As discussed in Part 1, the California Consumer Privacy Act of 2018 (CalCoPA) is a game-changing privacy act that sets a new bar for consumer privacy rights in the U.S. The primary reason it differs from existing legislation is that it goes beyond merely having to provide assurances or notices and requires organizations to be prepared to respond to individual requests with disclosures regarding consumers’ data collection and use.
The Act was Amended last week to add some explicit preemptions and to extent the timetable for the California Attorney General to promulgate rules and procedures governing opt-out to the sale of personal information and for making and responding to the requests for disclosures discussed below, among other things. It is likely that CalCoPA will be amended again, but nevertheless organizations should not delay in considering its impact. Although the act references January 1, 2020, affected organizations should start considering its implications as soon as possible. January 1, 2020, is the date that consumers can “request a business to disclose the categories and specific pieces of personal information that it collects about the consumer, the categories of sources from which that information is collected, the business purposes for collecting or selling the information, and the categories of 3rd parties with which the information is shared.” An important point is that those disclosures must cover the preceding 12 months. In other words, as of January 1, 2019, affected organizations must have made what could be significant changes to the way they process and track data to insure they can comply with the disclosure requirements.
At a high level the disclosures will have to cover essentially all the details as to what information is collected from and about a consumer for the preceding 12 months, as well as essentially all the details as to what information about a consumer was sold to other entities in the preceding 12 months. We will not get into the specifics on those disclosures here, because we first need to address the critical threshold question that you should be asking—will my organization be subject to CalCoPA?
Figure 1 shows a quick reference flow chart to tell if your organization is subject to CalCoPA. Although the decision points are fairly straightforward, some elaboration is necessary.
The first point of note is that CalCoPA only applies to entities operated for “profit or financial benefit” of owners or shareholders. If your organization fits that description you have to consider whether you collect personal information about California residents and do business in California. Although the act uses the term “consumer” throughout, it defines consumer to mean California resident. However, the location of the consumer during the collection is not limited so if you collect personal information from a California resident in any context it could be applicable.

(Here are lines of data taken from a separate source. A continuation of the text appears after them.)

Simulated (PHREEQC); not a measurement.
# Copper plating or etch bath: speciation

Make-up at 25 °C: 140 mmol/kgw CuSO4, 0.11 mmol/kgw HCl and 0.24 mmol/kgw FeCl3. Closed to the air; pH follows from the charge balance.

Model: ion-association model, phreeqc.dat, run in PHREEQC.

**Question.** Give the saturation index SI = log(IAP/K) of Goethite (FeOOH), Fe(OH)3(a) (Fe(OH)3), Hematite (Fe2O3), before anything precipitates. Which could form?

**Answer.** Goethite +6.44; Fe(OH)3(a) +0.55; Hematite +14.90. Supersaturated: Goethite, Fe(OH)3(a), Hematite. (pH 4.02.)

While the precise delineation of “doing business in California” is not provided, there are other California regulations that have provided a definition. One that may be a good reference point is from the California Corporations Code that defines “doing business” as “transact[ing] intrastate business,” which is further specified as “entering into repeated and successive transactions of its business in [California].” Given that CalCoPA is a privacy law, one might expect the protection to be broadly construed such that this doing business requirement may not provide much limitation. California could construe this act’s “doing business” to mean not much more than entering into transactions where a California consumer’s personal information is obtained and where the transaction involves either the consumer, the organization, or possibly some other aspect of the transaction physically located in California. An example of a situation that is likely safely excluded is if the organization only interacts with California consumers in a physical location outside of California, such as a brick and mortar store in another state. However, such a store that then ships store purchases to residents back in California may be in a gray area until further guidance is available.
If your organization does (or may) collect California residents’ personal information and does business in California, CalCoPA will only apply if one or more of three thresholds are met: your organization (1.) has reasonably large annual revenue (>$25,000,000), (2.) processes (receives, buys, sells, shares) personal information for over 50,000 consumers annually, or (3.) derives over half of its revenue from selling consumers’ personal information. Keep in mind that “consumer” here is still limited to California residents. So the first category relates to the size of the company only, while the other two relate to how much California consumer information the company handles on a gross and relative scale, respectively.
One important twist involves the second threshold, which in full states: “(B) Alone or in combination, annually buys, receives for the business’ commercial purposes, sells, or shares for commercial purposes, alone or in combination, the personal information of 50,000 or more consumers, households, or devices.” Unpacking the definitions of personal information, which includes a large number of categories including identifiers such as Internet Protocol (IP) addresses, and the defintion of “device,” which is “any physical device capable of connecting to the Internet,” suggests this threshold should be studied carefully as it may be the lowest bar for many companies. The full list of categories of personal information are listed below, but consider that merely collecting the IP address of separate devices could make this threshold fairly easy to meet.
Organizations should quickly get a handle on whether CalCoPA will apply to them, or if it may in the future in view of evolving business developments. If so, they should begin to make the changes necessary to insure the ability to comply with the requests for records starting on January 1, 2019.
DEFINITION OF PERSONAL INFORMATION:
(1) “Personal information” means information that identifies, relates to, describes, is capable of being associated with, or could reasonably be linked, directly or indirectly, with a particular consumer or household. Personal information includes, but is not limited to, the following:
(A) Identifiers such as a real name, alias, postal address, unique personal identifier, online identifier Internet Protocol address, email address, account name, social security number, driver’s license number, passport number, or other similar identifiers.
(B) Any categories of personal information described in subdivision (e) of Section 1798.80.
(C) Characteristics of protected classifications under California or federal law.
(D) Commercial information, including records of personal property, products or services purchased, obtained, or considered, or other purchasing or consuming histories or tendencies.
(E) Biometric information.
(F) Internet or other electronic network activity information, including, but not limited to, browsing history, search history, and information regarding a consumer’s interaction with an Internet Web site, application, or advertisement.
(G) Geolocation data.
(H) Audio, electronic, visual, thermal, olfactory, or similar information.
(I) Professional or employment-related information.
(J) Education information, defined as information that is not publicly available personally identifiable information as defined in the Family Educational Rights and Privacy Act (20 U.S.C. section 1232g, 34 C.F.R. Part 99).
(K) Inferences drawn from any of the information identified in this subdivision to create a profile about a consumer reflecting the consumer’s preferences, characteristics, psychological trends, preferences, predispositions, behavior, attitudes, intelligence, abilities, and aptitudes.